# An easy inequality from Nordic mathematical contests !?

Reference: Nordic Mathematical Contest, 1987-2009, R. Todev.

Question:

Let a, b, and c be real numbers different from 0  and $a \geq b \geq c$. Prove that inequality

$\frac{a^{3}-c^{3}}{3} \geq abc(\frac{a-b}{c} + \frac{b-c}{a})$

holds. When does the equality hold?

Proof:

We know that a, b and c are real, distinct and also non-zero and also that $a \geq b \geq c$.

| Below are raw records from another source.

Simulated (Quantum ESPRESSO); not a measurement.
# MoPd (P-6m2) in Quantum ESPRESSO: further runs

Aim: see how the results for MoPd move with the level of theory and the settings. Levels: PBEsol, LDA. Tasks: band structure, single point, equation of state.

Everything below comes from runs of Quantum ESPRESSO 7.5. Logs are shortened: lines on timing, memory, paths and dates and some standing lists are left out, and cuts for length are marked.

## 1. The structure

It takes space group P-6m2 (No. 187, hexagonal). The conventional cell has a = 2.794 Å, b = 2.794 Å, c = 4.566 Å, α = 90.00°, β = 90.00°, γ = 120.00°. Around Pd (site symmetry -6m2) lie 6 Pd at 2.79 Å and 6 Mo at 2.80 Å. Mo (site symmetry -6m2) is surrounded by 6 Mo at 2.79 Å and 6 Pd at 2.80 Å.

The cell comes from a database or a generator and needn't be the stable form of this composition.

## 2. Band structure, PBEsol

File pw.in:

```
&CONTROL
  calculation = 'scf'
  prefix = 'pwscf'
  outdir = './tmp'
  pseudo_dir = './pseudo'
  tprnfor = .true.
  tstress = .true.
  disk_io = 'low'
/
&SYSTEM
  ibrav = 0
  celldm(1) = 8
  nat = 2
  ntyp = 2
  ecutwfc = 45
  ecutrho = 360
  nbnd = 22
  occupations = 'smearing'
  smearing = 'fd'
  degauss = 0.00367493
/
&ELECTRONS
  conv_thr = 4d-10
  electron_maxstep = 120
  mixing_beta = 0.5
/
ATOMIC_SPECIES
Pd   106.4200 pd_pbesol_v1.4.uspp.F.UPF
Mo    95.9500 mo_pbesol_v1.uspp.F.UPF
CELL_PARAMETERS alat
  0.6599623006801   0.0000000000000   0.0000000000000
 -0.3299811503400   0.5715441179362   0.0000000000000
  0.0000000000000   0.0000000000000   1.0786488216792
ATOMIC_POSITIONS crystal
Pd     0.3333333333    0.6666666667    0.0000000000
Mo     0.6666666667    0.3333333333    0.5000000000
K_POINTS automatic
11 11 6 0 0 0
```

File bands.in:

Hence, $c-b \leq 0 \leq a-b$, we have $(a-b)^{3}\geq (c-b)^{3}$, or

$a^{3}-3a^{a}b+3ab^{2}-b^{3} \geq c^{3}-3bc^{2}+3b^{2}c-b^{3}$

On simplifying this, we immediately have

$\frac{1}{3}{(a^{3}-c^{3})} \geq a^{2}b-ab^{2}+b^{2}c-bc^{2}=abc(\frac{a-b}{c}+\frac{b-c}{a})$.

A sufficient condition for equality is $a=c$. If $a>c$, then $(a-b)^{3}>(c-b)^{3}$. which makes the proved inequality a strict one. So, $a=c$ is a necessary condition for equality too.

-Nalin Pithwa.